The anticipated recovery of nearly Rs50,000 crore from the resolution of the beleaguered Infrastructure Leasing & Financial Services (IL&FS) is unlikely to fix the problem over its default. In the absence of a clear financial sector resolution process, actual disbursement of the funds recovered could remain stuck in a legal quagmire, unless the government puts together a quick resolution process.
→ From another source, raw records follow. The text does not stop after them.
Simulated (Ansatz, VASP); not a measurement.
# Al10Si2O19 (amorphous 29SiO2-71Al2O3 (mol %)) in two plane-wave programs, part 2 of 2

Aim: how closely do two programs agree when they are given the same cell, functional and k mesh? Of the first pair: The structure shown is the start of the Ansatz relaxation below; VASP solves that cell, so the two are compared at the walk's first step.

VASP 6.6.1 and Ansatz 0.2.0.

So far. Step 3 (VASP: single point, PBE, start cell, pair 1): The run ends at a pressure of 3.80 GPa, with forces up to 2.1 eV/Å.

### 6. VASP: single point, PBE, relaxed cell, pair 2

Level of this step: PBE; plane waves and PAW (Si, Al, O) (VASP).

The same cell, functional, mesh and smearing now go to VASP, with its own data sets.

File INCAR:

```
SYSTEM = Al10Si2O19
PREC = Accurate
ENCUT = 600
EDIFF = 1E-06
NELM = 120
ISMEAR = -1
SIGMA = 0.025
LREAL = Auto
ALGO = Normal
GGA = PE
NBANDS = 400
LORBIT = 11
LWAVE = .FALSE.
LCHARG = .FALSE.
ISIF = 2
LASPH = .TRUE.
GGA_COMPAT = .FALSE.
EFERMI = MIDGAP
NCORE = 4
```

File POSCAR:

Persons close to developments believe that the government-appointed board at IL&FS, with plenty of cooperation from state governments and public sector units (PSUs) partners, has a fighting chance to recover nearly Rs45,000 crore to Rs50,000 crore. This is about 50% of IL&FS’s debt estimated at anywhere between Rs94,000 crore and Rs100,000 crore. Although we now have a higher recovery estimate than before, the absence of a resolution process that meets the demands of thousands of creditors, across geographies, needs to be addressed, especially when money from the sale and resolution is beginning to flow in.
The hydra-like IL&FS group, with 347 entities (with four holding companies and layers of step-down entities), began to default on its financial commitments in July 2018. Since then, a forensic audit and investigation agencies have exposed how a small coterie of executives, headed by founder Ravi Parthasarathy, had run this global corporate empire like a private fief, in cahoots with willing bureaucrats and dodgy businessmen.
A few months ago, the IL&FS board classified 169 of the 437 IL&FS entities into: Green (going concerns with a debt of Rs10,472 crore), Amber (partly recoverable debt of Rs16,372 crore) and Red (covering Rs61,375 crore which was largely irrecoverable). On 24th July, the company confirmed that it was close to recovering Rs20,000 crore. What is the basis of this expectation? Here is a quick run-down.
1.Around Rs4,000 crore has been recovered through sale of assets and from the borrowers of ILFS Financial Services (IFIN) who have begun to pay up.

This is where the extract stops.